The buses let out their masses on a plaza where visitors can use the only toilets available (two soles per person), buy more ponchos or water bottles, and get their tickets processed. “We’re going to do the upper tour in the morning,” said Yeshi. “Then we’ll have lunch here in the restaurant.” She gestured to the perfectly nice place behind her. “And then we’ll do the lower tour in the afternoon.”


Privately I thought it was a good idea to get to the highest point FIRST since I was guaranteed to be too tired to get there after lunch…and was I right? We stood in line for a while and admired the fact that the dogs of Machu Picchu take dead-to-the-world naps in the middle of thousands of people shuffling past. These are very calm dogs.
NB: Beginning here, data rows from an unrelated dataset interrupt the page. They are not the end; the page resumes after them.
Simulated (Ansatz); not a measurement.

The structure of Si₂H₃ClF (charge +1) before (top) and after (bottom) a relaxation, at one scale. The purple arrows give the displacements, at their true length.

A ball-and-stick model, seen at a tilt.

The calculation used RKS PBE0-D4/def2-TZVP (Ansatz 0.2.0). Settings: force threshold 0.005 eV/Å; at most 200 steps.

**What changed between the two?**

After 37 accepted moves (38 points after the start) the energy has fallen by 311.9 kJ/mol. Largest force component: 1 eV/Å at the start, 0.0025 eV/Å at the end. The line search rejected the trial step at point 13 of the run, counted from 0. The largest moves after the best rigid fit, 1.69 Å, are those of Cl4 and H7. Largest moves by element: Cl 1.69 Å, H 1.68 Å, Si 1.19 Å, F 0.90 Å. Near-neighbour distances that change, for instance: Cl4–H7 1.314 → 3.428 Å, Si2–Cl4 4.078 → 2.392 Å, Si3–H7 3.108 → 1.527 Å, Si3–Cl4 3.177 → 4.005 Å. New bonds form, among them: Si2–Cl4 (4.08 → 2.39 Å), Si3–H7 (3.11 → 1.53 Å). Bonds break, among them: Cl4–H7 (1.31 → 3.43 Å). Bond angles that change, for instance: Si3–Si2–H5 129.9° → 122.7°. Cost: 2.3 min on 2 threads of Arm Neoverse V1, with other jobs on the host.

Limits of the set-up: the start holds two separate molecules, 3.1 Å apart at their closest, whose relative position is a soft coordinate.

And I took photos of the plants. Not because I’m planty; I’m definitely not. But because they came in such dramatic colors and shapes; how could I not?!



Then we began The Climb.


I’ve been running up and down the stairs in my house for MONTHS now, at Barbara’s direction. (Barbara = astonishingly effective personal trainer = notable goddess in my personal pantheon.) What we did not figure on was that the Inca (ALL OF WHOM WERE SHORTER THAN ME) did not pay the slightest bit of attention to regularity.


One step would be four inches up; the next would be 18 inches up. The only thing that was consistent was that THERE WERE A LOT OF STAIRS. Up we went. And up. And up. We switchbacked as many times as the bus, only this time under my own power. Exhausting!



However, pausing to take in the view (and pant embarrassingly) was absolutely acceptable. “Take your time,” Julio chanted. (As did Yeshi and Sheila and Eddy.) “Take your time, drink some water, rest a minute to take a photo.” So I did. Eventually we reached the terracing level that led to the Inca trail to the Sun Gate (far beyond our sight and apparently closed at the moment). Walking along the terrace was FAR more fun than climbing stairs, and I was happy again!



I was so pleased I even asked Rusty to take my picture. For me, this is like posing for a snap at the top of Mount Everest!



We climbed just a little higher, and I got a photo of Rusty (who in this scenario has to represent the painfully young United States) talking with Yeshi, herself Qechuan (and a descendent of the Incan people; short and athletic.)



Everyone in Peru is short. Their toilets come up to mid-calf on me. When it comes time to sit down on one—or JEEZ stand up—I find I could wish for stronger knees…


The problem with photography on an iPhone is that there is just no good way to demonstrate depth. The river was SO far below us. The other mountains were across DEEP stretches of emptiness. I don’t have a photo that accurately represents the scale of this place; I just don’t. I tried panoramic shots, but they don’t really convey how incredible it is to be surrounded by all these towering peaks, with that river snaking its sacred way almost all the way around the foot of Huayna Picchu.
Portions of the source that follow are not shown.